It is ill-advised to drink untreated water from any lake, he added.

Arsenic warning signs were installed around Frame, Jackfish, Rat and Kam Lakes last fall.

These lakes have arsenic concentrations between 52 and 499.9 parts per billion, meaning people should avoid swimming, fishing and drinking from these lakes, and should not harvest plants, berries or mushrooms nearby.

Corriveau said there is no plan to put up warning signs at Niven, Range and Fiddler Lakes, which have arsenic levels of 10 to 51.9 parts per billion. Long and Grace Lakes are also in this range.

In total, six lakes were added to the GNWT's list of bodies of water with elevated levels of arsenic.

Three of these are unnamed lakes and were found to have arsenic levels above 52 parts per billion, meaning they are not considered safe for recreational activity.

These lakes are more like ponds, said Corriveau, and are not easily accessible to people.

The government also expanded its arsenic-impacted “area of interest,” to just north of Long Lake.

The area of interest includes land and water that is close to a mine, next to a body of water with higher arsenic levels, and where elevated levels of arsenic were found in the soil.

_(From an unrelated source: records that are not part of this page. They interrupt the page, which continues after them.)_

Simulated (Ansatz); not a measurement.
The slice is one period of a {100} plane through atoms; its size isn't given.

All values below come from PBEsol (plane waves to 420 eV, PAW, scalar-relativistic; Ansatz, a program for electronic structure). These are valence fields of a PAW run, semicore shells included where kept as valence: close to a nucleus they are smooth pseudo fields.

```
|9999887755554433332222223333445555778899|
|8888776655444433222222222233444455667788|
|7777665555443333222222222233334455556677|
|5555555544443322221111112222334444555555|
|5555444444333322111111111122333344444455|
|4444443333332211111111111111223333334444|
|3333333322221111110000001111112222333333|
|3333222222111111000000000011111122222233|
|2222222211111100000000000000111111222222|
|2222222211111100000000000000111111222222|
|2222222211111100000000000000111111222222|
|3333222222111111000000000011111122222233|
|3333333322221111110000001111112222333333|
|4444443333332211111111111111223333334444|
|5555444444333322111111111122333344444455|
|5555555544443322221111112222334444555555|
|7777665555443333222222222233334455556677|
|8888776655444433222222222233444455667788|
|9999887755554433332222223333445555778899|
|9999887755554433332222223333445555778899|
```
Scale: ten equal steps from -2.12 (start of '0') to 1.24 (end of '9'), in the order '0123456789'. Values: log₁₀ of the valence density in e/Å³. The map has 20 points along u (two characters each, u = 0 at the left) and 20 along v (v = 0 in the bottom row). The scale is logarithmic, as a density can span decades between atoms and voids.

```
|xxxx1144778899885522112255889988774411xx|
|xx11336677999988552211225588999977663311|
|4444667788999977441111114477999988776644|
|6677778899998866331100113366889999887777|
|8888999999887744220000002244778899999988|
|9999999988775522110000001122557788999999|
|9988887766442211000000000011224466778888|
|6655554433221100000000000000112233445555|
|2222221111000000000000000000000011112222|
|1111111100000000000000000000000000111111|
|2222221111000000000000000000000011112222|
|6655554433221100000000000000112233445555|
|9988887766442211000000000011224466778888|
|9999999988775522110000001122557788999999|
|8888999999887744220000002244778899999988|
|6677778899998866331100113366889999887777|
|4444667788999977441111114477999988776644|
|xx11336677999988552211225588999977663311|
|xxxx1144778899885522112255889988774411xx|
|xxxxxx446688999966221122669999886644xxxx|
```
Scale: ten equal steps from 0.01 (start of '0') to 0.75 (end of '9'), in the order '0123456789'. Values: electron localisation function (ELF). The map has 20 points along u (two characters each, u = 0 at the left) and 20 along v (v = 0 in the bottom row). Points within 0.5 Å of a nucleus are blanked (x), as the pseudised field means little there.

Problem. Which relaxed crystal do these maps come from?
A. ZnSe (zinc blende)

“It's really a quite minor change,” said Corriveau of the lands and lakes added to the government's area of interest.

He said the area was expanded based on new data, including the results from the Human Health and Ecological Risk Assessment that was delivered to the federal government in January.

That study examined the risks to people, wildlife and plants from exposure to arsenic and other contaminants that are in the environment as a result of past gold mining at Giant Mine.